Gustavo Acosta &Carlos Gonzalez
Flying was a dream and an obsession for centuries until the airplane was invented. Although now we are able to fly assisted by mechanical devices, we still look at birds in a mix of wonder and envy. As a result wings are seen as the means of transforming, and flying as the ultimate metaphor of freedom, the image of total liberation. In art history there any many examples of artists who have been inspired by the act of flying and as a consequence reflected it on their works.
Here we have two contemporary Cuban artists whose works are connected to this idea: Gustavo is using it as a resource for his paintings and Carlos is more interested in the actual possibility of flying, translating this interest to his sculptures.
The Great Systems- Gustavo Acosta
The idea of being constantly watched drove him to paint what seem like views seen through night vision goggles. These images looked like they were made by somebody who went around while everybody was sleeping and registered what he saw. While experimenting in this direction Gustavo started to play with the color green and the infinite possibilities that it offered. This led him to use the color as a filter, as if he was permanently looking at his surroundings through a green glass. The result is these group of paintings in which he has ‘softened’ the color in a more even tone, getting farther away from the goggles effect and giving the impression of an image captured when the light had a rare diffusion.
In this series of works Gustavo is exploring night views in which he shows us how cities are mapped out by their lights reflected against the dark background of a starry night, almost like electric Nazca lines. There is a sense of abstraction with pure color points made of light dots, the pitch black background emphasizing the emptiness between the ground and the air.

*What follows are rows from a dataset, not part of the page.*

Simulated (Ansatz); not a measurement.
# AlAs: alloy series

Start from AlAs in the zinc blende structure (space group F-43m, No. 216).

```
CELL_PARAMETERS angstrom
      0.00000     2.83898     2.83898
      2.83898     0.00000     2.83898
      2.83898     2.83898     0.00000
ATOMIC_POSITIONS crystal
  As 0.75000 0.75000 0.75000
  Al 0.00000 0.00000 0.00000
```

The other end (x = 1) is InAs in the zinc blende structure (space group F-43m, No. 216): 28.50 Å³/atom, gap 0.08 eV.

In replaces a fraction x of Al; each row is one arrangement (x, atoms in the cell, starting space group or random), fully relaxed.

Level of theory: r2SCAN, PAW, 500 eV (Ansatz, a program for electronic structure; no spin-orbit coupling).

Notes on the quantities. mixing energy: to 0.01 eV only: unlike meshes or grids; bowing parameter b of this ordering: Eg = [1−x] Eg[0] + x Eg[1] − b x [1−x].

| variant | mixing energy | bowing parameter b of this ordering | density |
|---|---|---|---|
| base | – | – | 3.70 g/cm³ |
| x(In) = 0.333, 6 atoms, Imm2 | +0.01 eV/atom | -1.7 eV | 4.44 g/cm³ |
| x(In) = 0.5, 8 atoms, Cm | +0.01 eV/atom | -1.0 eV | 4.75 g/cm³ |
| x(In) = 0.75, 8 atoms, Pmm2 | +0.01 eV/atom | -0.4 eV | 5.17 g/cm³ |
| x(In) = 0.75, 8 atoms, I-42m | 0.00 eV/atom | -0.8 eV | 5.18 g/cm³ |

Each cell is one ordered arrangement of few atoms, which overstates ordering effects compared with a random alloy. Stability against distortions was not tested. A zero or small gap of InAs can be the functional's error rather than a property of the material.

Flights of Fancy- Carlos Gonzalez’s sculptures
In this new group of sculptures Carlos Gonzalez continues exploring the natural world yet with a clear departure from his last solo exhibition a couple of years ago. His hard angular forms have dissipated giving space to more organic and voluptuous pieces. While the previous works reminded us of insects, these new ones are inspired by birds and connected elements such as seeds and flowers. Carlos keeps looking at nature for inspiration and these pieces are his very personal interpretations of it. Seemingly mimicking wings and plants he is bringing to light the overlapping of nature, science and flying devices that seem ready to take off. While the works looks like mechanical artifacts, there is still the poetry of nature. The monumentality of his work is balanced by the delicacy and intricacy of each piece, part of a complicated yet delicate oeuvre.